Item #116974 A vintage portrait photograph of Captain Samuel White Sweet (1825-1886, sea captain, surveyor and photographer). Captain Samuel White SWEET.

A vintage portrait photograph of Captain Samuel White Sweet (1825-1886, sea captain, surveyor and photographer)

An albumen paper print (approximately 130 × 72 mm), mounted on paper with a printed caption and border (external dimensions 171 × 118 mm).

The mount is a little cockled in the margins beyond the photograph; a tiny imperfection in the negative is visible in the top left-hand corner (well clear of the portrait proper); in excellent condition.

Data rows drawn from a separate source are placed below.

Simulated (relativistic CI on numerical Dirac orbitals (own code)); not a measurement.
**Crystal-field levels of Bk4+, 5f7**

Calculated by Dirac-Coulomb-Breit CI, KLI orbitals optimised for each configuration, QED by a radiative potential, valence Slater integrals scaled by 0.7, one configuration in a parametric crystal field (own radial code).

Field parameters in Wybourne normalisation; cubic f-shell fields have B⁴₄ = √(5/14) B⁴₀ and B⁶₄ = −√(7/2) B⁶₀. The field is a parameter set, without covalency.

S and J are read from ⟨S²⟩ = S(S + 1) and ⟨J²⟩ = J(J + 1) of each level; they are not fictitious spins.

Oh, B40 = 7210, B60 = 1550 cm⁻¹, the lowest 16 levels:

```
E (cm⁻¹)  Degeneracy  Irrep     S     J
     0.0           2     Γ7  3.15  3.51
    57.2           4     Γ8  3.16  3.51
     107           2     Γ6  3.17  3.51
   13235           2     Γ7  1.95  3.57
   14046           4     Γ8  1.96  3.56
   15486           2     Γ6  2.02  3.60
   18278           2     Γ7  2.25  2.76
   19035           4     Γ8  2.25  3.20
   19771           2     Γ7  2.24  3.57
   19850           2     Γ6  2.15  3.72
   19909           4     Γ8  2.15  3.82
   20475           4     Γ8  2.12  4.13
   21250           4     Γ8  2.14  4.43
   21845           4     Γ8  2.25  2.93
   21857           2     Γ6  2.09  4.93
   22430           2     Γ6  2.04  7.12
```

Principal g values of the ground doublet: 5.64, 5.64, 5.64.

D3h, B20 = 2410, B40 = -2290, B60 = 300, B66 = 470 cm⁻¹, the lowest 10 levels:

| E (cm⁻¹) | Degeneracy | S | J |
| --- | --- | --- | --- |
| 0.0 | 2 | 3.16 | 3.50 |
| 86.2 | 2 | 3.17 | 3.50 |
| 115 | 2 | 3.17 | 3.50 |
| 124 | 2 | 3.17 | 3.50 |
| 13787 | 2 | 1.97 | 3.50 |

'In January 1869 Sweet took command of the two-masted schooner "Gulnare", which was later bought by the South Australian government for the Northern Territory survey expedition'. Between February 1869 and April 1872, he made five trips to the Northern Territory. 'In September [1870] in Darwin he photographed the official party at the ceremonial planting of the first pole of the overland telegraph; he also took pictures of the township, the men at work and forest scenery.' He spent the next three years as a master mariner based in Adelaide until 11 May 1875, when 'his ship the "Wallaroo", with his wife aboard, ran aground in a gale on Office Beach, Wallaroo. An inquiry attributed it to Sweet's error of judgment, and he was censured. He retired from the sea, opened a photographic studio in Adelaide and concentrated on landscapes. With his horse-drawn dark room he travelled through South Australia taking hundreds of skilful pictures of the outback, stations and homesteads. The colony's foremost documentary photographer of the 1870s, in the early 1880s he was one of the first to use the new dry-plate process' ('Australian Dictionary of Biography'). This plate has been removed from a copy of 'Notable South Australians' by George Loyau, published in Adelaide in 1885. The majority of copies we have inspected over the decades were not issued with a photograph of Sweet. A number of different portraits may be found; all may be presumed to be self-portraits, but the size and composition of this variant make it stand out.